Putin wants to travel to South Africa next month. The host country would prefer he didn’t.

President Vladimir V. Putin of Russia is pushing ahead with plans to attend a summit in South Africa next month, even as the host nation grapples with diplomatic and legal fallout of his expected presence, South Africa’s deputy president said on Friday.

South Africa is scheduled to hold a meeting of BRICS nations — Brazil, Russia, India, China and South Africa — in Johannesburg in August. The heads of state from the other four nations are expected to attend, but an international arrest warrant for Mr. Putin has placed South Africa in a quandary.

“It’s a big dilemma for us,” the deputy president, Paul Mashatile, told the South African news website News24. “Of course, we cannot arrest him. It’s almost like you invite your friend to your house, and then arrest them. That’s why for us, his not coming is the best solution.”

The International Criminal Court has accused Mr. Putin of war crimes over his role in the abduction and deportation of Ukrainian children. South Africa, a member of the court, is obligated to arrest Mr. Putin if he arrives in the country. Mindful of their warm relations with Russia, South African officials have said they are seeking legal advice in assessing their obligations to the international court.

“The Russians are not happy, though,” Mr. Mashatile said. “They want him to come.”

Mr. Mashatile leads a committee tasked with figuring out how to handle the diplomatic headache. South African officials have pitched several possible solutions, all of which have failed to convince their counterparts in the BRICS nations, Vukani Mde, Mr. Mashatile’s spokesman, said.

A virtual summit was rejected, and so was the possibility of Russia’s foreign minister, Sergey V. Lavrov, standing in for Mr. Putin. There was also no “unanimous support” for the proposal to move the summit to China, which is not a member of the international court, Mr. Mde said.

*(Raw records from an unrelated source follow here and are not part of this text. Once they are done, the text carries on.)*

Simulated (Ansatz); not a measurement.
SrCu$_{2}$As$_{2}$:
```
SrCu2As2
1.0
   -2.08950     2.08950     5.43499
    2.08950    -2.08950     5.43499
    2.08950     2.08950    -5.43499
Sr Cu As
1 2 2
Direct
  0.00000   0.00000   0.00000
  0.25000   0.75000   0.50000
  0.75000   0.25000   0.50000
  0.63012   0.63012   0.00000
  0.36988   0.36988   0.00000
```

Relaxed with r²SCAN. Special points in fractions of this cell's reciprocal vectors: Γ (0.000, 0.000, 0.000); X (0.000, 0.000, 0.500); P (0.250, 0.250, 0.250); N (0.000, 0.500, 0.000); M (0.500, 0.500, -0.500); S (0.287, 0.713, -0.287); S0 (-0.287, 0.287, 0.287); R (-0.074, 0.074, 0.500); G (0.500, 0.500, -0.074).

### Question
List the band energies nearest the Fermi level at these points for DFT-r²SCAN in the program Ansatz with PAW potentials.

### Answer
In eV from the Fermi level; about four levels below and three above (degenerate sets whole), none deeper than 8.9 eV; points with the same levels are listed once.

Russian officials have pushed back, and are unhappy with the possibility of Mr. Putin being excluded from attending a meeting of heads of state. South Africa, however, is still trying to find a workaround, with its president, Cyril Ramaphosa, continuing to speak with Mr. Putin on the matter, the spokesman said.

“The South African government is very wary of an unprecedented situation of arresting a sitting head of state,” Mr. Mde said.